Thursday, September 07, 2006

Playing the terror card again

Bush's confession that the CIA has been secretly holding prisoners is a cynical move to boost Republicans in the polls.



By Glenn Greenwald

President Bush acknowledged on Wednesday, for the first time, that the CIA has been holding top al-Qaida prisoners, including Khalid Sheik Mohammed, in secret prisons. Bush announced that 14 such prisoners would be transferred to the Pentagon's custody at Guantánamo Bay, Cuba. The president also said that those prisoners would be tried before a military commission and, consistent with a Supreme Court ruling in July, would be afforded the protections of the Geneva Conventions.

This announcement may appear superficially to constitute a reversal, or even a capitulation, by the Bush administration, but there are significant political benefits to be gained from the White House's maneuver, including election-season pressure on lawmakers to support policies the administration has pursued all along for the "war on terror."

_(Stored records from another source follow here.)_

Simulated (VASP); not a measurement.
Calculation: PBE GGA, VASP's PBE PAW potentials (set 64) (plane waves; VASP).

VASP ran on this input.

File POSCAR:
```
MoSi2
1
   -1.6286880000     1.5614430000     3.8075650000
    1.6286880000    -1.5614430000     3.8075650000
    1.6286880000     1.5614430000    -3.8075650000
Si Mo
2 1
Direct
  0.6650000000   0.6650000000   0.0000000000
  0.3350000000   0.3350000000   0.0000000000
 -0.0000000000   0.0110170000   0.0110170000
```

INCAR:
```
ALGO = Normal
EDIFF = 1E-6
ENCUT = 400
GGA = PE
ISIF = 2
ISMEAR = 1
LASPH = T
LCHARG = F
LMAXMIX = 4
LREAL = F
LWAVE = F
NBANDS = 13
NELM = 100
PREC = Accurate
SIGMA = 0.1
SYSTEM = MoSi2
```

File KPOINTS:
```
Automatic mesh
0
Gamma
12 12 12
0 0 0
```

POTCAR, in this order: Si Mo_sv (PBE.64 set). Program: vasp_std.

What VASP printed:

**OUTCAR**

Last November, reporter Dana Priest revealed in the Washington Post that the Bush administration has "been hiding and interrogating some of its most important al-Qaida captives" in secret CIA-operated prisons, known as "black sites," located in Eastern Europe and elsewhere around the globe. Shortly thereafter, ABC News reported that one of those prisoners was Mohammed, the al-Qaida member who the Bush administration claims was the "mastermind" of 9/11. ABC also reported that in one of the black sites, Mohammed was subjected to "waterboarding," a practice the White House describes as an "enhanced interrogation technique" but that many human rights advocates consider to be a form of torture.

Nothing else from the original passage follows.